Locker Radiant Heatshielding is now available with potentially limitless visuals by way of partnership with Locker Architectural. The perfect marriage of Locker Heatshielding functionality and Locker Architectural aesthetics, with engineering collaboration from both.
With over 40 years successful use in the offshore industry to protect people and equipment from radiant heat, Locker were approached by Galliford Try (now Vistry Partnerships) to provide a bespoke solution that would provide protection for personnel and infrastructure from the effects of a fire scenario at the adjacent processing plant, whilst also providing something that would also be aesthetically pleasing to look at.
The desired protection could easily have been provided with Lockers standard Heatshield range of panels but would have been unsightly, being a purely industrial product.
With a vast amount of experience in Architectural facades Locker were able to incorporate our standard offshore product the Mini ES Heatshield with a layer of image perf to provide a decorative architectural image perforated façade with a practical application.
Standing at 4m in height the Heatshield fence which replaced the existing 2m high acoustic fence provides an excellent practical solution allowing for safe occupation of the new housing estate whilst also providing an attractive feature for the occupants.

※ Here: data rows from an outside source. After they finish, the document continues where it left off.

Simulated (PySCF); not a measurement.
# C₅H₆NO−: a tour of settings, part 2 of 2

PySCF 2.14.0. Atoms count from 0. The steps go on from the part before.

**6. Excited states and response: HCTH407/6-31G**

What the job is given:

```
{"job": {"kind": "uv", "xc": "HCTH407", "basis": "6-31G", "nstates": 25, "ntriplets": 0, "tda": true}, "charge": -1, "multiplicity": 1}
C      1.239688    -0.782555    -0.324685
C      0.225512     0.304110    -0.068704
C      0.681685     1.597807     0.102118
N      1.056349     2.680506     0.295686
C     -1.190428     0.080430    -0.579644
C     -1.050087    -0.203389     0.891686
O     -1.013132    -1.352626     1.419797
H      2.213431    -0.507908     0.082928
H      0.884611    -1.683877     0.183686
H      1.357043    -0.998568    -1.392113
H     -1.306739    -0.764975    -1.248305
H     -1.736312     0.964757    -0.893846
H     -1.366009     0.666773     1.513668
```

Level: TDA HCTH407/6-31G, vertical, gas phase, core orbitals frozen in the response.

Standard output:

The engineering ensure that the Locker offshore heatshields could be used with ‘image perf’ panels was challenging. The correct open area had to be found so as to ensure that the performance of the Heatshields was not compromised.
‘Image perf’ has almost limitless possibilities and can replicate most pictures, company logos or photographs purely by using hundreds or even thousands of varying sized hole diameters and pixilation and is available from 0.5mm to 3mm thick.
Working with their Architectural counterparts Locker Heatshielding were able to offer a full turnkey solution, supplying not only the vast amount of 3m long Heatshield panels, but also providing the design of a bespoke support structure and installation of the panels.
The Heatshield wall is constructed in 3m wide sections, supported by 200mm SHS sections with a mounting flange plate which is bolted back to the cast in anchors. The support structure has been designed and verified by our engineers to accommodate both the weight of the panels and the associated wind loads. The structural integrity of the proposed Heatshield fence was independently verified by a structural engineer.
Locker Heatshields have undergone extensive testing at independent N.A.M.A.S. approved laboratories and, with a front face radiant heat up to 60kW/m², the resultant radiant heat reduction recorded at a distance of 150mm behind the Heatshield was in excess of 83%.
The combination of the Locker Heatshield and Architectural façade has huge potential for use in both industrial and commercial applications such as service stations and fuel storage / power generator enclosures to name but a few.